# **Loop Scheduling Algorithms for Power Reduction\***

Ted Zhihong Yu, Fei Chen and Edwin H.-M. Sha Department of Computer Science and Engineering University of Notre Dame Notre Dame, IN 46556

#### ABSTRACT

The increasing demand for portable computing has elevated power consumption to be one of the most critical parameters for execution of loops which constitute most of the computation of scientific applications. The reduction of a schedule length is usually considered to be opposite to the reduction of power. This paper presents a novel loop pipelining approach to reduce power consumption while reducing the schedule length. Power consumption is measured by transition activity between operands of successive operations. Both initial scheduling and loop scheduling across iterations try to reduce the transition activity at the inputs to the functional units. A series of experiments show that our method achieves considerable power dissipation and schedule length reduction.

#### 1 INTRODUCTION

The time critical sections of computation intensive applications, such as multimedia applications and DSP systems, usually consist of loops of instructions. The strict limitation on power dissipation which portability imposes, must be met by the system while still satisfying computational requirements.

This paper presents a *loop pipelining* methodology that targets at reducing power dissipation of the execution of the loop schedule. Loop pipelining explores scheduling opportunities by arranging operations across iteration boundaries. Rotation scheduling is a loop pipelining algorithm whose effect is characterized by retiming data flow graph (DFG) of the loop body. The rotation scheduling, however, does not consider the power dissipation. And it was not clear how we can reduce a schedule length and the power dissipation at the same time by loop pipelining. Our loop scheduling approach integrates power dissipation reduction into rotation scheduling. Since the exponential growth of scheduling space with the number of operations in the loop prohibits a complete search through the problem space, rotation scheduling exhibits both efficiency and flexibility in minimizing the transition activity of the inputs to the functional units. After a sequence of rotations, we get the final schedule that both satisfies a predefined iteration bound and reduces power dissipation.
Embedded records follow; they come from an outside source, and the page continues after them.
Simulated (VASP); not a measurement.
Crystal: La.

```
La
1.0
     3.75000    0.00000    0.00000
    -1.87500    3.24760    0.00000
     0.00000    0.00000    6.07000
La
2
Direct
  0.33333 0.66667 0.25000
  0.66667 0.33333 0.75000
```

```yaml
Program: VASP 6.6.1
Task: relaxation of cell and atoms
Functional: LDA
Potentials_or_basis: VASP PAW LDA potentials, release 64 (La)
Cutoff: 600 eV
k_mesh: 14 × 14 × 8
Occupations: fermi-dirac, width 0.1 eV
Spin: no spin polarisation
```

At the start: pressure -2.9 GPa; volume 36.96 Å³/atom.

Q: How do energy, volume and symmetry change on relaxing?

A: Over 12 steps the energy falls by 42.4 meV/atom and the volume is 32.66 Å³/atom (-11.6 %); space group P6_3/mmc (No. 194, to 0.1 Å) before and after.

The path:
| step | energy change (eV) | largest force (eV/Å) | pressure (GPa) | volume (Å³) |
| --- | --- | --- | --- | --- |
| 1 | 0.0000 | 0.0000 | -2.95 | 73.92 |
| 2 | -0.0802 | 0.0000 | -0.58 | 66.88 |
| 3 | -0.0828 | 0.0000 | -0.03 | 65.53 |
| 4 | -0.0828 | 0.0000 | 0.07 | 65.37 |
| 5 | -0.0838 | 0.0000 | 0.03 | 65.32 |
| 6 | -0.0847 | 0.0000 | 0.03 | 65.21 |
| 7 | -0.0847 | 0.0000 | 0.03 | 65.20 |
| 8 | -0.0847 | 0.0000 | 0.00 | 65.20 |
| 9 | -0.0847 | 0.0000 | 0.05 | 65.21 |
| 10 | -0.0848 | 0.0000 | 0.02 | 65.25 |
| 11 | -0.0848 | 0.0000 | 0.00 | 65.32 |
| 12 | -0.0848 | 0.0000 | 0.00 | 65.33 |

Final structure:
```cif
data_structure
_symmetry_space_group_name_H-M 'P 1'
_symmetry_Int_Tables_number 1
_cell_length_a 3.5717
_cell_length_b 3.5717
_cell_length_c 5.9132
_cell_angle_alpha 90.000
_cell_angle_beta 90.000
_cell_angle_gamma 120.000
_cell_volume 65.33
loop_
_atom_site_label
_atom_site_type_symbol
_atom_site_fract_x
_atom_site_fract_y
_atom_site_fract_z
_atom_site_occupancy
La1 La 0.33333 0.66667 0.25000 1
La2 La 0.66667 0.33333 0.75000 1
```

Studies concerning low power design have proposed several different solutions. Irwin, et. al, [3] study the effect of several standard compiler techniques such as loop unrolling, software pipelining, and recursion elimination on power consumption. They show that *software pipelining* decreases the number of stalls by fetching instructions from different iterations. Hence, total energy consumption reduces due to reduction in stalls and program



Figure 1. Original Data Flow Graph

takes fewer cycles to finish (therefore average energy per cycle is greater). However, the studied techniques themselves don't target at power minimization.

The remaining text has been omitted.